That Dramatic Emergency Meeting At Buckingham Palace Turned Out To Be About Prince Philip’s Retirement From Doing Public Stuff
If you’re like me, then you were probably cursing Twitter every time you got up in the middle of the night to look at your phone to see if Prince Philip died, or if one of THE QUEEN’s Corgis betrayed her by enlisting in Morrissey’s anti-royal brigade, or if Prince Hot Ginge dumped Meghan Markle and declared that he can no longer fight the fact that he’s a ginger gay whose type is skinny fat American dude bloggers with shit for brains.
The Daily Mail was the first to plant the seeds that caused Twitter to instantly grow a field of wild speculation. Before I went to bed last night, they reported that THE QUEEN had summoned her entire household from across the land to a mysterious emergency meeting at Buckingham Palace. Now, I love a good dramatic emergency meeting. It’s very Illuminati-esque. But not one that starts in the morning (London time)! Twitter burped up all kinds of speculation from the French media saying that Prince Philip had died to THE QUEEN announcing that she’s giving up the throne to Prince Hot Ginge announcing his engagement to an ex-blogger/basic cable TV star. Many said that the BBC would make an announcement about the emergency meeting at 8am London time. Apparently, it’s protocol for the BBC to make announcements about royal deaths at 8am. I tried to stay up for the earth-shattering news, but my eyelids wouldn’t let me. Finally at around 2 in the morning (PST), I checked my phone and learned that the big dramatic announcement was 95-year-old Prince Philip deciding that he’s too old to cut ribbons at events. Prince Philip is retiring from doing public events. That was the announcement. Damn that sneaky old coot for fucking with my sleep like that. He’s good.
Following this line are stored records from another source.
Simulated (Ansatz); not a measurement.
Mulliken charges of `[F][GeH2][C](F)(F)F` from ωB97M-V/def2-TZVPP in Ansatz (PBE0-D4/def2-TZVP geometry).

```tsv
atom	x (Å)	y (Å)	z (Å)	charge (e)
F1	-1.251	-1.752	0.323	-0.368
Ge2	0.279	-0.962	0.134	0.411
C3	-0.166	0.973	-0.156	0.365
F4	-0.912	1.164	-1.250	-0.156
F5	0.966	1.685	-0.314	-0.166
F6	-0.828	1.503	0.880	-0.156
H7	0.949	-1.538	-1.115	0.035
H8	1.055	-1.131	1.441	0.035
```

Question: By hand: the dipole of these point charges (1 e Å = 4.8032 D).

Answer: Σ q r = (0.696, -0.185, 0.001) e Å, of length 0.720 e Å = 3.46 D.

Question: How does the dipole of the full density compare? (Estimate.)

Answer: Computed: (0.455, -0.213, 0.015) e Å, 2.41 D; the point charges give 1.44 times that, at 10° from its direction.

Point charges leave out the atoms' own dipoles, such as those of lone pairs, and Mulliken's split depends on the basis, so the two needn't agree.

Before the announcement of Prince Philip’s retirement was made, more messiness ensued. The Sun published a story about Prince Philip’s death, but pulled it down after reporters said that the announcement had nothing to do with the health of THE QUEEN or her man. All that crazed speculation was finally shushed with the Royal Family’s announcement that after 65 years of being a professional royal, Prince Philip is done with waving and shaking hands at events.
— The Royal Family (@RoyalFamily) May 4, 2017
PP (not to be confused with our beloved PP, Phoebe Price) has done over 22,000 solo events throughout the decades. He’ll do his last official engagement in August. After the announcement was made, Royal PP did an event where he joked (I think) that he’s standing down because he can’t stand up much longer. Oh that PP!
— BBC News (UK) (@BBCNews) May 4, 2017
So come August, Prince Philip’s long-reign as the ole’ messy royal who says offensive shit and accidentally flashes his crotch scepter and in a kilt will come to an end. Here’s hoping that Prince Hot Ginge picks up where Prince Philip left off and accidentally flashes his crotch scepter in a kilt. It’s the least the royal family can do for all of us who lost precious amounts of sleep while anxiously wondering if THE QUEEN’s favorite pocket book went missing and she brought in every member of her staff to grill them one by one about its whereabout. That really was my first thought after hearing about that dramatic emergency meeting.